Knowing times tables is very important for children for many reasons. Perhaps the most obvious is that it saves time when calculating.

If a child has to count up in fives and count on fingers to know how many lots have been counted (i.e. 5, 10, 15, 20, 25, 30) it is going to take them a whole lot longer than knowing the answer ‘off by heart’. Knowing times tables up to at least 10 times 10 is an incredibly powerful tool and really does make maths easier.

Just as important is that the knowledge of times tables is needed to work out any written multiplication or division, whether the long or short method is used. Divide 39 by 7 for example. If we know that 5 times 7 is 35 then it is easy to see that 39 divided by 7 is 5 remainder 4. If we don’t know that 5 x 7 is 35 then the problem gets a whole lot harder. Not knowing these facts is a major reason why many children and indeed adults think that they are no good at maths and why division is one of the main problem areas in teaching maths.

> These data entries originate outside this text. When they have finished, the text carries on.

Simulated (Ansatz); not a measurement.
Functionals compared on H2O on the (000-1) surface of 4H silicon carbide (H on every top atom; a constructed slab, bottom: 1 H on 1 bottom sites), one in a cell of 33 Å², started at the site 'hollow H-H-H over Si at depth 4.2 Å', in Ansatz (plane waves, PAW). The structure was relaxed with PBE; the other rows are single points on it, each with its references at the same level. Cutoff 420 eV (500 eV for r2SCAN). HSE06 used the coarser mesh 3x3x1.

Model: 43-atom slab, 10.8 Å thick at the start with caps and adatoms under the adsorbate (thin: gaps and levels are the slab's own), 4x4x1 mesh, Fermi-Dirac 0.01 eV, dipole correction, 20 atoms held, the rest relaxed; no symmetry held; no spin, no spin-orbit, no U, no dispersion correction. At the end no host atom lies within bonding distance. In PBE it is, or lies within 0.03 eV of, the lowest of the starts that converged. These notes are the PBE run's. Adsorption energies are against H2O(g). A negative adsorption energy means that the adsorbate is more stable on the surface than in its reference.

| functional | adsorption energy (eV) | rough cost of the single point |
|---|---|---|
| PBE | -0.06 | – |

The introduction to algebra also needs a good knowledge of times tables.

C = 6. What is 7C + 3? Easy if you know that 6 x 7 is 42. Just add another 3 to make 45.

What can I do to help?

Times tables will be taught at school, but every child works at a different rate. Some find learning facts by rote very easy, others really struggle. But there is a very limited time in school and much of the real work in learning tables will probably be done at home. Good old Mum and Dad!

How can they be learned? There are many different ways. Some believe that singing them really helps, others recite them, almost like a poem, whilst many children like to time themselves to see how quickly a table can be completed. Another option is a quick fire computer game and there is no reason why our maths games cannot be used. (You do need the Flash Player although we are hoping to bring out some new games in the near future which will not use the Flash Player.) All seem to have one thing in common – repetition. Even now in some classrooms the whole class recite a table; that was the way I first learnt them many, many years ago!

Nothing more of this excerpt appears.